Tesla CEO Elon Musk is talking to investors he could potentially include in his bid to acquire social media platform Twitter — reports The New York Post.
Musk this week made a formal offer to purchase Twitter for $43 billion USD in cash after buying a 9.1% stake in the social media giant to become its largest shareholder earlier in the month. The Tesla CEO was originally invited to join Twitter’s board of directors, but he instead set his sights on acquiring the company outright.
According to sources close to the matter, Musk could announce a new plan that includes one or more partners within days. One likely possibility, the sources said, is for Musk to team up with private-equity firm Silver Lake Partners.
“This is not over,” said a source close to the situation.
Musk and Silver Lake go way back — the equity firm was planning to co-invest in Tesla to take the electric vehicle (EV) maker private in 2018. Egon Durban, co-CEO of Silver Lake, is a member of Twitter’s board and reportedly led Musk’s deal team during the (failed) 2018 effort to take Tesla private.
It remains to be seen whether Musk’s talks with potential partners will even bear any fruit and, if they do, whether Musk will simply add them to his existing bid or present Twitter with an entirely new proposal — perhaps raising the current offer.
Twitter’s board of directors on Friday announced the unanimous adoption of a limited duration shareholder rights plan, commonly referred to as a “poison pill,” just one day after Musk tendered his offer to buy the company.
The so-called poison pill will prevent Musk from buying more than 15% of Twitter, keeping any hostile takeover efforts from the Tesla CEO at bay for the time being.

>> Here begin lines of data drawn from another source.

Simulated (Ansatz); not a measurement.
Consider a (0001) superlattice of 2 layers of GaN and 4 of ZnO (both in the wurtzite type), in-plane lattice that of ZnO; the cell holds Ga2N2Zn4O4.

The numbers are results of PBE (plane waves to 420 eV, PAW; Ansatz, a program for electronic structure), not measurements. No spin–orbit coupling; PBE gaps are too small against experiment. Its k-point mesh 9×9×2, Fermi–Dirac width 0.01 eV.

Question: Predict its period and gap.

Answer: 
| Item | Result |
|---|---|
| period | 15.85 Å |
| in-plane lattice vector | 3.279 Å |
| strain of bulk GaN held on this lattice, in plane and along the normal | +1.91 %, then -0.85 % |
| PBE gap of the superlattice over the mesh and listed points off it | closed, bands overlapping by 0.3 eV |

However, the move may not stop other entities or people from acquiring their own stakes of up to 15% in the company and working with Musk to force a sale, make changes in Twitter’s executive leadership, or push for other changes in the company.
Twitter is yet to file its shareholder rights plan with the U.S. Securities and Exchange Commission (SEC). The SEC filing will include more details on whether the poison pill prevents like-minded investors from teaming up to buy a greater than 15% stake in the company.